Re: Request for meals info offline
From: Sharon Villines (sharonsharonvillines.com)
Date: Wed, 18 Jun 2008 06:31:19 -0700 (PDT)
I think Jennifer's list is a very good summary of meal problems. I rarely attend common meals so I'll add my reasons to hers:

5. Noise, noise, noise. I don't understand why kids are allowed to run and yell during meals. And the parents are the ones who most need community meals so there are normally lots of kids. And the parents are oblivious.

6. Unpredictability of menus and food content. What I think I'm signing up for is not what is served. Last minute switches, running out of the only two items I wanted to eat. Unadvertised unusual ingredients -- lasagna is an Italian dish with large flat noodles, cheese, tomato sauce, plus maybe ground beef, with simple but characteristic Italian spices. It is not carrot puree, tofu, macaroni, and no salt. (I'm exaggerating but not by much).

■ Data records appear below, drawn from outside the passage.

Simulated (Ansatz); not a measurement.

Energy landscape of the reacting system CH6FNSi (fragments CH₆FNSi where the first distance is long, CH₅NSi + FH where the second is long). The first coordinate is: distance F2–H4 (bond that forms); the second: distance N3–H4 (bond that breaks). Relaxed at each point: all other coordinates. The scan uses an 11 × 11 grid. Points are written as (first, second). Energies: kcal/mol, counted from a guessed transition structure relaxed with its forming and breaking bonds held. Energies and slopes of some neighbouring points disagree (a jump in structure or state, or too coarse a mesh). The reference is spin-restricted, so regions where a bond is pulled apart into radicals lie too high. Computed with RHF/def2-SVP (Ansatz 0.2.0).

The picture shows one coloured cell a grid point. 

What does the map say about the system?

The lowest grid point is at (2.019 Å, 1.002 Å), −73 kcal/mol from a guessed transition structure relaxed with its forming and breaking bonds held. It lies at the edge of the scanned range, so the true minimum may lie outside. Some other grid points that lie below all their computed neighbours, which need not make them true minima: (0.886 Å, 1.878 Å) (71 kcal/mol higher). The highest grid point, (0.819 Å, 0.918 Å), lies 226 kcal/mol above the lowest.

7. Unpredictable schedule. Serving 30-45 minutes late is the norm but if you allow for this and arrive late, the meal will be served on time and there will be no food left -- or only salad.

8. Too formal. Having tables set in a restaurant with waiters, is wonderful. Without waiters, too structured and too much work, and harder to choose with whom you would like to sit.

9. No real conversations. Between the kids, the passing food, the random assortments of people, I can't really discuss anything. Conversation about life, politics, work, etc., is the reason I have meals with people. I can do food more easily at home.

10. Serving "family style." When I discovered buffet dining, I felt like I had died and gone to heaven and always served this way in my home. The gourmet cooks I know also serve this way unless they hire waiters. Here, sometimes we serve buffet and sometimes we don't -- it isn't predictable.

11. Noise, Noise, Noise. You never know who is going to turn on what kind of music. I fear going to a meal and having to ask again to have it turned off or down. Even if the music starts out quietly, it gets steadily louder throughout the meal until someone objects.

12. I forget to go.

I'm sure there are various solutions to all these "problems" but with larger and more diverse communities, I honestly don't think enough people want to "solve" them in the same way. Can 65 adults with internationally diverse cultural backgrounds, an age range of 1-85, at least 5 different lifestyles -- working outside the home, inside the home, small children, etc. -- manage to support a community meal that any of them will attend every week?

In contemporary life, we may just be used to having too many other options.

What does work nicely are small informal gatherings around food. People bring take out and eat together -- either by ordering together or ordering separately and just happening to be there together -- or a combination. Or Tray Dinners. Everyone brings their own food on a tray, perhaps bringing something to share.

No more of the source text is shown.